There’s a rhythm here that carries you through both triumph and trial. I’ve watched fireworks burst over PNC Park, heard the roar at Heinz after a Steelers touchdown, and felt the hush of concert crowds waiting for the Eagles or Kenny Chesney to take the stage. Each moment feels brighter in this place, whether it’s a field trip with my kids, new discoveries in old neighborhoods, or the familiar drive up Mt. Washington to catch the skyline shining back. Yet, for every celebration, Pittsburgh has been witness to deep struggle, too. Some days you lift your spirits with a good meal in the Strip, other days you’re just grateful you made it back across the river.
Pittsburgh teaches a kind of perseverance that doesn’t ask for applause. It’s found in weathered faces, silent prayers, strangers sharing directions, and the strength of family simply showing up again tomorrow. The transformation happens slowly, like rust on your favorite truck or the steady thrum of tires on wet pavement — you don’t notice until you’re through the worst and realize the city helped you hold on. Loving Pittsburgh means reckoning with its contrasts: celebration set against conflict, light against shadow, all of it reflecting off glass and water with stubborn hope.

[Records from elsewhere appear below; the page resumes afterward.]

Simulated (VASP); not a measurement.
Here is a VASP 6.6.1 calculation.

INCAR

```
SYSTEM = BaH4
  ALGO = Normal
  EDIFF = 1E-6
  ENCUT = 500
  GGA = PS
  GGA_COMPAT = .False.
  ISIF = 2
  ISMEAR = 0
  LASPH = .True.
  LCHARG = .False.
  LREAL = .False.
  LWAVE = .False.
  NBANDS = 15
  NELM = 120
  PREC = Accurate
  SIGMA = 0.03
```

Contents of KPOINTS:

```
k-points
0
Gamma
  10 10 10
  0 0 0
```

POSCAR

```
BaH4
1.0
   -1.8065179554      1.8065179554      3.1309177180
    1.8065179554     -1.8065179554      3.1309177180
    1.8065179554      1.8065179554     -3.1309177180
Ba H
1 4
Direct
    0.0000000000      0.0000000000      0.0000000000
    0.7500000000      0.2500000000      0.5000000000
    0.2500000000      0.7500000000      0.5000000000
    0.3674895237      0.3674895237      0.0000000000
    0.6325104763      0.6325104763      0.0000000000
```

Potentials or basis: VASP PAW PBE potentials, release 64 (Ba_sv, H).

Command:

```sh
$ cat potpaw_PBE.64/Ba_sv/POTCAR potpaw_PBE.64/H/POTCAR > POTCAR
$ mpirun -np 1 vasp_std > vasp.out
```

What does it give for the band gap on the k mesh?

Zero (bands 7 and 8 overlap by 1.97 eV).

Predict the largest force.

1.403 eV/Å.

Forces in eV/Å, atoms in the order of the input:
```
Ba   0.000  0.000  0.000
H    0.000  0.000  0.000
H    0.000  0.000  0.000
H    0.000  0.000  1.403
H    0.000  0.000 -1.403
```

This week, write about a place or memory in Pittsburgh that stayed with you. Maybe it was a landmark, a quiet street, a day that began in hardship but ended in relief. How did the city’s spirit help you through? Which moment made you feel at home, or reminded you to keep going?
Write for yourself, not perfection — what did the city teach you about holding on? Where do you see the mercy in its streets?
Sometimes, just making it to sunrise is the biggest win. In Pittsburgh, every day feels worth showing up for — rain or shine.